Note: unsigned arithmetic never overflows, and behaves as "modulo 2^n". Signed arithmetic overflows with undefined behavior.

Yes, the behavior of both of your examples is the same. See C99 6.2.5 §9 :
A computation involving unsigned operands can never overflow,
because a result that cannot be represented by the resulting unsigned integer type is
reduced modulo the number that is one greater than the largest value that can be
represented by the resulting type.

unsigned char c = UCHAR_MAX;
c++;
Basically yes, there is no overflow, but not because c is of an unsigned type. There is a hidden promotion of c to int here and an integer conversion from int to unsigned char and it is perfectly defined.
For example,
signed char c = SCHAR_MAX;
c++;
is also not undefined behavior, because it is actually equivalent to:
c = (int) c + 1;
and the conversion from int to signed char is implementation-defined here (see c99, 6.3.1.3p3 on integer conversions). To simplify CHAR_BIT == 8 is assumed.
For more information on the example above, I suggest to read this post:
"The Little C Function From Hell"
http://blog.regehr.org/archives/482

Very probably yes, but the reasons for it in this case are actually fairly complicated.
unsigned char i = 255;
i++;
The i++ is equivalent to i = i + 1.
(Well, almost. i++ yields the value of i before it was incremented, so it's really equivalent to (tmp=i; i = i + 1; tmp). But since the result is discarded in this case, that doesn't raise any additional issues.)
Since unsigned char is a narrow type, an unsigned char operand to the + operator is promoted to int (assuming int can hold all possible values in the range of unsigned char). So if i == 255, and UCHAR_MAX == 255, then the result of the addition is 256, and is of type (signed) int.
The assignment implicitly converts the value 256 from int back to unsigned char. Conversion to an unsigned type is well defined; the result is reduced modulo MAX+1, where MAX is the maximum value of the target unsigned type.
If i were declared as an unsigned int:
unsigned int i = UINT_MAX;
i++;
there would be no type conversion, but the semantics of the + operator for unsigned types also specify reduction module MAX+1.
Keep in mind that the value assigned to i is mathematically equivalent to (i+1) % UCHAR_MAX. UCHAR_MAX is usually 255, and is guaranteed to be at least 255, but it can legally be bigger.
There could be an exotic system on which UCHAR_MAX is too be to be stored in a signed int object. This would require UCHAR_MAX > INT_MAX, which means the system would have to have at least 16-bit bytes. On such a system, the promotion would be from unsigned char to unsigned int. The final result would be the same. You're not likely to encounter such a system. I think there are C implementations for some DSPs that have bytes bigger than 8 bits. The number of bits in a byte is specified by CHAR_BIT, defined in <limits.h>.
CHAR_BIT > 8 does not necessarily imply UCHAR_MAX > INT_MAX. For example, you could have CHAR_BIT == 16 and sizeof (int) == 2 i.e., 16-bit bytes and 32 bit ints).

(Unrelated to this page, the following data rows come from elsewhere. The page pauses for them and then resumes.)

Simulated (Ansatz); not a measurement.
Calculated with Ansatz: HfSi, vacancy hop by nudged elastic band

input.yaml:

There's another alternative that hasn't been mentioned, if you don't want to use another data type.
unsigned int i;
// ...
i = (i+1) & 0xFF; // 0xFF == 255
This works because the modulo element == 2^n, meaning the range will be [0, 2^n-1] and thus a bitmask will easily keep the value within your desired range. It's possible this method would not be much or any less efficient than the unsigned char/uint8_t version, either, depending on what magic your compiler does behind the scenes and how the targeted system handles non-word loads (for example, some RISC architectures require additional operations to load non-word-size values). This also assumes that your compiler won't detect the usage of power-of-two modulo arithmetic on unsigned values and substitute a bitmask for you, of course, as in cases like that the modulo usage would have greater semantic value (though using that as the basis for your decision is not exactly portable, of course).
An advantage of this method is that you can use it for powers of two that are not also the size of a data type, e.g.
i = (i+1) & 0x1FF; // i %= 512
i = (i+1) & 0x3FF; // i %= 1024
// etc.

This should work fine because it should just overflow back to 0. As was pointed out in a comment on a different answer, you should only do this when the value is unsigned, as you may get undefined behavior with a signed value.
It is probably best to leave this using modulo, however, because the code will be better understood by other people maintaining the code, and a smart compiler may be doing this optimization anyway, which may make it pointless in the first place. Besides, the performance difference will probably be so small that it wouldn't matter in the first place.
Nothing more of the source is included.